TECHNICAL NOTES

Equipment
The Service Center uses 3 scanners. A Kodak Photo CD Imaging Workstation 4220 scans 35mm, 4 in. x 5 in., and 120 format transparencies and negatives. It consists of a PCD Scanner 4045, a UNIX-based Sun SPARC Station data manager PC, a PCD Writer 225 which writes scanned images to a Kodak Photo CD, and a Kodak XLS 8650 Color Printer which prints index prints to insert in CD jewel cases. All software is proprietary to Kodak.

A Xerox DocuImage 620s flatbed scanner with an automatic sheet feeder scans text or grayscale images up to 11.5 in. x 17 in. Proprietary XDOD software, requiring Windows NT, scans to TIFF format through a Hewlett-Packard Vectra PC.

An Epson 836XL flatbed scanner scans color or grayscale images up to 11.5" x 17". An adapter for transparencies allows scanning of negatives or positive transparencies from 35mm to 11.5" x 17". Epson Twain Pro software allows scanning into any TWAIN-compliant application. LaserSoft SilverFast, an Adobe Photoshop plugin, provides a scanning interface with Photoshop.

The Service Center has 2 PCs. The HP Vectra is a 266 Pentium II with 128MB RAM, an 8GB hard drive and an ultrawide SCSI board. It drives both the DocuImage and Epson scanners through the use of dual-booting to either Windows 95 or Windows NT. A Dell Dimension 450 Pentium II with 128MB RAM and a 16.8GB hard drive does other computing under Windows 98. Neither PC is used as the Web site server.

A Hewlett Packard Color LaserJet 5 printer is networked to both PCs.

A Hewlett Packard CD Writer Plus 7200 is used for storing archival digital files to CD.

The managers of the California State Library Web site have offered web server space on a temporary basis.

Scanning
Several 35mm slides and 4x5 in. negatives are scanned on the Kodak Workstation. Black and white photos, line drawings, and text are scanned on the DocuImage scanner. Large transparencies, glass lantern slides, 4x5 in. negatives, and original broadsides and lithographs are scanned on the Epson scanner. This selection of various formats allowed a good comparison of scanner operation, requirements, and results.
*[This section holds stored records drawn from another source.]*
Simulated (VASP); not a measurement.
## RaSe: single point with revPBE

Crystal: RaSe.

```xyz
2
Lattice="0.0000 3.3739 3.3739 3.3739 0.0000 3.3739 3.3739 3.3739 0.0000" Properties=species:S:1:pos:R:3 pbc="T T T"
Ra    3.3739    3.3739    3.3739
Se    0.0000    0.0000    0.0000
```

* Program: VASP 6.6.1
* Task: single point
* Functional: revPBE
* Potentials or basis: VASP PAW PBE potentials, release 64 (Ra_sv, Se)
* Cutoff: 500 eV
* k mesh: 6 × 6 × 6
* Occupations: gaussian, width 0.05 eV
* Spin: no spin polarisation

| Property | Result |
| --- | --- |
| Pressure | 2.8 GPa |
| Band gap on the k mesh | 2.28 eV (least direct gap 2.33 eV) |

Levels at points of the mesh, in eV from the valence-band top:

Sometimes the same images were scanned from different media, because there existed negatives and prints and 35mm slides for the same images. When this was the case, the basic database search terms remain the same, so a query will yield all images for online comparison. For the most part, images were not enhanced to "improve on" the original documents, although in some cases spots or creases were removed during the manipulation process.

Estimated time spent scanning and manipulating images, formatting three sizes and naming files, and storing TIF files on CD’s is about 8 hours for 30 images. This varies, of course, with frequent changes in formats or conditions of source documents.

Software
Scanning software used is that packaged with the respective scanner, as indicated above.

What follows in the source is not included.